Guest blog post by Samantha Hornby.
The following is a transcription of the above infographic discussing the North American apparel industry, statistics on apparel ecommerce and what apparel inventory software is all about.
The global textiles, apparel and luxury goods market had total revenues of $3,049.5 billion in 2011. In 2010, China’s textile industry processed 41.3 million tons of fibre, which accounted for 53% of the world’s total production.
In Canada, the apparel industry is a growing modern industry no longer defined by the location of a sewing machine, but based on its output throughout its value chain. Many new jobs and opportunities are being created for the thousands of young Canadians now studying in colleges and universities. Of the approximately 73,000 employees in the apparel industry, 37% are wholesalers and in 2010, Canadian households spent, on average, $2,500 (CDN) on apparel, footwear and related products and services. In the US in 2010, American households spent, on average, $1,800 (CDN) on apparel, footwear and related products and services. Most garment production for the US market is now in developing countries such as China, Dominican Republic, El Salvador, Guatemala, Honduras, India and the Philippines. However, manufacturing production in the US has increased by about 5.7% since June 2009 – its fastest pace in a decade.
65% of mid-large size retailers in Canada had an eCommerce site in 2010, with most planning to have a site within 5 years. Although the Canadian numbers are good, US retailers and marketers are even better at utilizing the internet for driving apparel sales and have been consistently providing more sophisticated online offerings. These include components that allow consumers to compare prices, follow style trends, view new collections and read customer ratings and reviews. Mobile eCommerce in the US continues to grow. eCommerce is very important to the apparel industry and although many companies have taken the leap to selling online the opportunity still remains for those who have not. Clothing, accessories and shoes are one of the most popular categories of items purchased over the internet.
Anyone who has worked in the apparel industry with clothing, shoes sporting goods and similar products knows the inherent complication of dealing with large numbers of products that are similar, yet need to be tracked separately. Some common issues for those in the industry include: the ability to get stock information in real time, the ability to easily make changes to product information and, the ability to manage numerous product codes properly.

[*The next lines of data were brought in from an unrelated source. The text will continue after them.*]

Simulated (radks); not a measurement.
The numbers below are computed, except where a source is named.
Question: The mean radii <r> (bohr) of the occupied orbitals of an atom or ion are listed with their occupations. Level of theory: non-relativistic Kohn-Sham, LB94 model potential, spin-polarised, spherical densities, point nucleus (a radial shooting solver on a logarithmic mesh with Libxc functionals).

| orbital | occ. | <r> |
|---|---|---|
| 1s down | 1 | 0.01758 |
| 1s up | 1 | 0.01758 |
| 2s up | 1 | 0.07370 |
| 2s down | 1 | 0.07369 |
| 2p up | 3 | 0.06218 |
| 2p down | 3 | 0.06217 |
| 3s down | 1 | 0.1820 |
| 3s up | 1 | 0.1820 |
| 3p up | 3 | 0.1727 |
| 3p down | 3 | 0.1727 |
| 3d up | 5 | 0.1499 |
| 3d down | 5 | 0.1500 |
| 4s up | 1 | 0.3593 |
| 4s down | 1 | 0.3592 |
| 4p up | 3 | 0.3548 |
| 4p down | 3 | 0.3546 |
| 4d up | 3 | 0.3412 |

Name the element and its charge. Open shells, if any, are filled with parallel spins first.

These common issues can all be addressed with proper apparel inventory software. When searching for apparel software, it is best to search for a system that includes apparel specific functionality but also functionality for all business operations such as an ERP system. Enterprise resource planning (or ERP) is a fully integrated system that includes inventory, accounting and contact management and is designed as an end-to-end solution for all aspects of business operations. Some ERP systems will also include eCommerce integration.
Apparel inventory software specific functionality includes product generation and an order entry and purchasing matrix. With product generation, users define a base part number (such as style) with variations in the product ID to account for size and colour. This is particularly useful in situations where users not only need to create dozens of variations of a product, but need to input descriptions, categories, pricing and other product information. Replicating this information manually across dozens of variations can be both time-consuming and error-prone.
With apparel products, since both sales and purchase orders are likely to contain products of the same style with varied colours and sizes, it is much easier to enter quantities in a matrix for a given style. Using an order entry and purchasing matrix, an order entry employee can place orders by navigating a matrix of all colours and sizes for a given style, adding quantities where appropriate. This will create multiple order lines in a fraction of the time it would take to key them in line by line. The same functionality should be available for placing purchase orders. Similarly, a matrix approach to price changes on a sales order or purchase order can save time and reduce the chance of errors. For example, one style of product may come in 5 colours and 7 sizes creating 35 discrete products for inventory tracking purposes (see screen shot in infographic).